Five weeks and 19 interviews later, presumptive Democrat presidential nominee Joe Biden has not been asked directly about the substantiated sexual assault accusations from Tara Reade.
Joe Biden might not be guilty. But the corporate media is.
Here’s what we know. We know Tara Reade alleges that in 1993 her boss, Sen. Joe Biden, sexually assaulted her, and we know that five people have thus far corroborated that she told them about this at the time. We know that, and we know that Vice President Biden denies committing sexual assault, and further, denies his office even received a complaint.
Next, we know that Reade has demanded Biden open his sealed Senate records, which should contain a report if one was filed, and that Biden has thus far refused.
Finally, we know that the corporate media ignored and manipulated this story for weeks and that some still remain silent on it. Just Wednesday morning, one popular Washington newsletter got to the subject after 14 more important stories, choosing to characterize it as “The Story That’s Not Going Away.”
It’s a difficult spot for corporate media to be in. For months, liberal guests, anchors, and reporters at CNN, MSNBC, CBS, NBC, ABC, The Washington Post, The New York Times, and elsewhere propped up Biden’s candidacy against Sen. Bernie Sanders. With a baggage train that stretches to Beijing, and well into a public cognitive decline, he was not the ideal Democratic candidate.
He didn’t embody youth, he wasn’t black, and he’s wasn’t a woman for three, but he also wasn’t gay, broke, or deeply unlikable. Finally, he wasn’t a communist. Or to sum it all up, he seemed the safest bet.
Or was he? Shortly after Sanders was defeated and all declared well, it began to unravel, first with strange interview after strange interview, and then boom: With a five-times corroborated sexual assault allegation. Tough to ignore, right? You’d think so. But maybe not.
The Washington Post interviewed Reade shortly after she made her first, less serious allegation of uncomfortable touching in an essay in April 2019, but didn’t publish the interview. In March 2020, Reade went public with accusations of sexual assault, but still nothing from the Post. The Post did eventually publish — after The New York Times ran a story on the accusations, which was almost three weeks after she went public. The Times editor in chief then admitted the paper quietly edited its story under pressure from the Biden campaign.
A Washington Free Beacon review of all 10 interviews with the vice president in the three weeks after the accusation found nary a question on the charge. On April 16, 24 days after the allegation, a CBS reporter asked Sanders what he thought, but even then couched the question, asking about Sanders ally Rep. Alexandria Ocasio-Cortez saying “she thinks its legitimate and relevant to talk about sexual assault allegations against Joe Biden.”
“Do you agree?”
Biden had yet to face one direct question.

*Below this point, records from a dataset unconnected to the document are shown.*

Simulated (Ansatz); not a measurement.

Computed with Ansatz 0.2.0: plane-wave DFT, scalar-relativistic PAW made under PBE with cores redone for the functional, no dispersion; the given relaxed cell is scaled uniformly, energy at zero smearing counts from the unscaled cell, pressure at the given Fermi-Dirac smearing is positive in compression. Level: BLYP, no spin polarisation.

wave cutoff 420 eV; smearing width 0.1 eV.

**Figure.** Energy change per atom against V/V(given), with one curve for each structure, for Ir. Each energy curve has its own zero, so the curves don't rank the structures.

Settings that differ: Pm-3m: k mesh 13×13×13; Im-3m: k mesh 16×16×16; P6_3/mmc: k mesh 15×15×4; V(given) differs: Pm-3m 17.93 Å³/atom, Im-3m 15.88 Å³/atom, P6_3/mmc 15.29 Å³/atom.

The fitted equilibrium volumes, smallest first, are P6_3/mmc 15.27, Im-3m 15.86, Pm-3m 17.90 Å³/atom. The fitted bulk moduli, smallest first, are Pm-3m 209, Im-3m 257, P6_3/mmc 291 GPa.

It was still another day before CNN reported on the story at all, couching their coverage as “Democrats [grappling] with questions” about the accusation.
On Sunday, not a single morning show mentioned the news. On Monday, The Washington Post’s story was titled, “Trump allies highlight new claims regarding allegations against Biden.” By Tuesday, five weeks into the story, a Media Research Center analysis found 24-hour news network CNN had spent shy of 15 minutes on the story, PBS had spent seven minutes, MSNBC had spent less than five minutes, CBS had spent one minute, and NBC and ABC, zero seconds.
Five weeks and 19 interviews later, Biden has not been asked.
The coverage stands in stark, vivid, bloody contrast with the corporate media’s crucifixion of Justice Brett Kavanaugh — a man accused by two women, one of whom could not prove she’d ever met the judge, and the other, whose accusations were not corroborated by a single source.
In the 12 days after Kavanaugh’s first accuser was revealed, ABC, CBS, and NBC spent nearly six hours on the story, and CNN and MSNBC declared him guilty. The Federalist’s Mollie Hemingway chronicled the differences in coverage exhaustively here.
There’s a lesson in this contrast. The corporate news media doesn’t care about women, nor truth. They care about ruling and will sacrifice any offering that gets them closer to it. Victims of sexual assault both real and imagined, they’re just bodies on the altar — unless the accused is in a protected class. Eat your hearts out, Aztecs.
It’s not just Biden and Kavanaugh. It’s the reason anchors, reporters, and executives at nearly every corporate channel, newspaper, and even NPR have been accused of sexual harassment, assault, or rape over the past five years, but only Roger Ailes is the subject of a miniseries and a feature film.
Sexual assault is serious business. It shames victims, destroys families, and ruin lives. Unfortunately, for too many in politics and the corporate media, sexual assault is serious business as usual.
Joe Biden might not be guilty. But the corporate media damn well is.